Prime minister confident of future

Iraqi Prime Minister Nouri al-Maliki tells reporters Saturday he was the target of a bombing last week. (Associated Press)
Rebecca Santana Associated Press

BAGHDAD – Weeks before the U.S. pullout, Iraq’s prime minister confidently predicted Saturday that his country will achieve stability and remain independent of its giant neighbor Iran even without an American troop presence.

Nouri al-Maliki also warned of civil war in Iran’s ally Syria if Bashar Assad falls – a view that puts him closer to Tehran’s position and at odds with Washington. The foreign policy pronouncement indicates that Iraq is emerging from the shadows of U.S. influence in a way unforeseen when U.S.-led forces invaded eight years ago to topple Saddam Hussein.

“The situation in Syria is dangerous,” al-Maliki told the Associated Press during an interview at his office in a former Saddam-era palace in Baghdad’s Green Zone. “Things should be dealt with appropriately so that the spring in Syria does not turn into a winter.”

The Obama administration has been outspoken in its criticism of Assad’s bloody crackdown on protests that the U.N. says has killed more than 4,000 people so far, the bloodiest in a wave of uprisings that have been dubbed the Arab Spring.

Iraq has been much more circumspect and abstained from key Arab League votes suspending Syria’s membership and imposing sanctions on the country. That has raised concern that Baghdad is succumbing to Iranian pressure to protect Assad’s regime. Tehran is Syria’s main backer.

Al-Maliki insisted that Iraq will chart its own policies in the future according to national interests, not the dictates of Iran or any other country.

Some U.S. officials have suggested that Iranian influence in Iraq would inevitably grow once American troops depart.

“Iraq is not a follower of any country,” al-Maliki said. He pointed out several areas in which Iraq had acted against Iran’s desires, including the signing of the security agreement in 2008 that required all U.S. forces to leave Iraq by the end of this year. Iran had been pushing for all American troops to be out of the country even sooner.

But he also took pains to emphasize that Iraq did want to maintain good relations with Iran as the two countries share extensive cultural, economical and religious ties.

“Clearly, we are no enemy to Iran and we do not accept that some who have problems with Iran would use us as a battlefield. Some want to fight Iran with Iraqi resources as has happened in the past. We do not allow Iran to use us against others that Iran has problems with, and we do not allow others to use us against Iran,” he said.

The prime minister defended his country’s stance when it comes to how to address the instability roiling neighboring Syria right now.

Al-Maliki said Iraq believes the Syrian people’s rights should be protected and that his government has told the Syrian regime that the age of one party and one sect running the country is over. Syria is ruled by a minority Alawite regime, an offshoot of Shiism, that rules over a Sunni Muslim majority.

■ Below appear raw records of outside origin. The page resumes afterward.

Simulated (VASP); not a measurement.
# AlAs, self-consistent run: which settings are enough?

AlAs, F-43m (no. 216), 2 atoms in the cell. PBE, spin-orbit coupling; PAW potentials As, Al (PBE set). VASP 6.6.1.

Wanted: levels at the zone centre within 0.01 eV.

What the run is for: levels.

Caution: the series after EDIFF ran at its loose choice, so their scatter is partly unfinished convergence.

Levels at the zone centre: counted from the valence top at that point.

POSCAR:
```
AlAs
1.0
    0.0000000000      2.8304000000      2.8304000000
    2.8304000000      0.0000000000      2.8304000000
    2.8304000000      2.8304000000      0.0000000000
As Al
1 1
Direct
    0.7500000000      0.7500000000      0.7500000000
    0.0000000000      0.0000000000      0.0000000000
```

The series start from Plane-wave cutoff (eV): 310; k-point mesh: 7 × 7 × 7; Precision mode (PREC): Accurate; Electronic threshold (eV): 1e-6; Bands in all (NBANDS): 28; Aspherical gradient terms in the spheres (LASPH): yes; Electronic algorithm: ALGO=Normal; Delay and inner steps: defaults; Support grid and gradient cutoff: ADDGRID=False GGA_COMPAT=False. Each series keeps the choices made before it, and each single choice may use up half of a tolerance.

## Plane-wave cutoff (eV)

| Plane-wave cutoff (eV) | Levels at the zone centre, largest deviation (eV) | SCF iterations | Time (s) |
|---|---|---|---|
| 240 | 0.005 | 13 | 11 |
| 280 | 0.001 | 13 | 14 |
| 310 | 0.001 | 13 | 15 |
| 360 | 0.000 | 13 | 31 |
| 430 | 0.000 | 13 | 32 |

The Iraqi prime minister even said that members of the Syrian opposition had recently asked to come to Iraq, and that his government would meet with them. But he distanced himself from calls for Assad’s ouster, warning that could plunge the country into civil war.

“The killing or removal of President Bashar in any way will explode into an internal struggle between two groups and this will have an impact on the region,” al-Maliki said.